Las Vegas Sun

April 26, 2024

BRIAN GREENSPUN: WHERE I STAND:

Partnership can make our history start now

Brookings, UNLV will offer ideas, data to let our leaders make Vegas great

History was made at UNLV last week.

When the historians look back at the date and time at which UNLV, Las Vegas, Nevada and the rest of the Mountain West states began to take their rightful place as leaders in the 21st century, I am pretty sure they will look at Sept. 8, 2008, as the day it all began.

There are times and events that occur in each of our lives that we just know will leave lasting impressions. The birth of a child, a wedding day, a long-awaited and much-earned promotion at work — can each portend events that change our.

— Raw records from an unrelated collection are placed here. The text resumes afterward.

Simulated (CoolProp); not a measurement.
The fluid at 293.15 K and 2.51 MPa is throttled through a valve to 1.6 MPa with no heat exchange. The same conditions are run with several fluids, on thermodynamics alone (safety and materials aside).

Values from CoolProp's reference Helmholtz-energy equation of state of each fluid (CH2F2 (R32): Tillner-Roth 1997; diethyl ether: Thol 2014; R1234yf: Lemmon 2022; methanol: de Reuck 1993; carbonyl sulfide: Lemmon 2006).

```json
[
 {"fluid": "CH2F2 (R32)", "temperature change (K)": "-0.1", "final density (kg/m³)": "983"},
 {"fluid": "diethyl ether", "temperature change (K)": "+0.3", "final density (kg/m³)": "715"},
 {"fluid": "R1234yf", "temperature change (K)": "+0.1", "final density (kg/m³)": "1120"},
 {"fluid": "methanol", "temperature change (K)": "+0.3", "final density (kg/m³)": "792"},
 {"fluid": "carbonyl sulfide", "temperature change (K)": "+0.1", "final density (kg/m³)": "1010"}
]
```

Last Tuesday’s announcement at UNLV of the Brookings Mountain West Initiative was one of those days. And it couldn’t have come at a better time.

The Brookings Institution is a nonprofit public policy organization based in Washington, D.C. This “think tank” is almost 100 years old and is consistently heralded as Washington’s most influential, most quoted, most trusted institution of its kind. As far as think tanks are concerned, it doesn’t get any better than Brookings.

And last week, Brookings chose UNLV to be its partner!

Here’s where I admit a bias. I am an honorary trustee of the Brookings Institution and invested “up to here” in UNLV. I am not objective when it comes to these two institutions. But, so what? I can still count, I can still understand and I can still believe in the tomorrows that this partnership can make available to Las Vegans.

I can count the number of times in the past few decades when we were told by people who “knew” that Las Vegas had seen its best days, that Las Vegas was going to dry up and blow away and that Las Vegas was going to suffocate from its own stifling inability to lead its residents toward a better future, choosing instead to sacrifice tomorrow for a fancier, yet fleeting, today.

And I understand why that happens, especially now. People are scared, they are worried and they are mad — at someone, anyone — for what has happened to them, to us! It is understandable that, without proper leadership, people allow themselves to wander around, lost in their own concerns and failing to think clearly enough about what must get done so people grow and prosper. And, as is evident in our own state, frustration and ignorance lead to bad decisions at the ballot box, which lead to worse decisions by elected officials.

In light of all this, last week’s announcement was the culmination of some good decisions, some courageous decisions and some extraordinarily insightful decisions.

While all heck was breaking loose in Carson City this year — ideologically induced budget cuts that cared not about higher and lower education in this state — there were some good people at UNLV who kept their heads on straight.

Universities across this country would have given significant portions of their fat endowments for a shot at a partnership with the esteemed Brookings Institution, but that organization’s sights were aimed westward, specifically at Las Vegas. Las Vegas represented the epicenter of what Brookings is convinced will be the new American heartland. What was Chicago in the mid-1800s, Los Angeles in the mid-1900s will be Las Vegas’ turn in the middle part of the 21st century.

And how we get there, what kind of decisions we must make as a community and state in the next few years, and the facts, figures and policy recommendations needed to make those decisions are right in the sweet spot of what Brookings is all about.

The opportunity to study this region from its core, the structure to produce the policy considerations necessary and the ability to push those issues at all levels of government to make the Mountain West states the center of this century’s universe are challenges that excite every scholar in the Brookings family.

Ron Smith and Neal Smatresk saw it all and made this a top priority for UNLV. Strobe Talbott and Bill Antholis at Brookings saw their path westward and pushed hard to make this happen. All that was needed were the resources to bring this to a head when all around us were losing theirs.

Enter the Lincy Foundation and a $14 million gift to UNLV that paved the way for the Brookings-UNLV partnership.

And when we heard the inaugural lectures later that day by Antholis, Mark Muro and Rob Lang, two things happened. It became abundantly clear that UNLV, through this partnership, had stepped up and is on its way to the top of the heap of universities in this region. And it reaffirmed the extraordinary value proposition that Brookings scholars will bring to Las Vegas and the region.

As a start, they brought facts and figures. They brought quality critical thinking about the incredible challenges that are ahead. And they brought ideas and solutions that leave your mouth agape at the very thought of what we could have with just a modicum of leadership.

All that happened on Tuesday. Imagine what we can all do this week!

Brian Greenspun is editor of the Las Vegas Sun.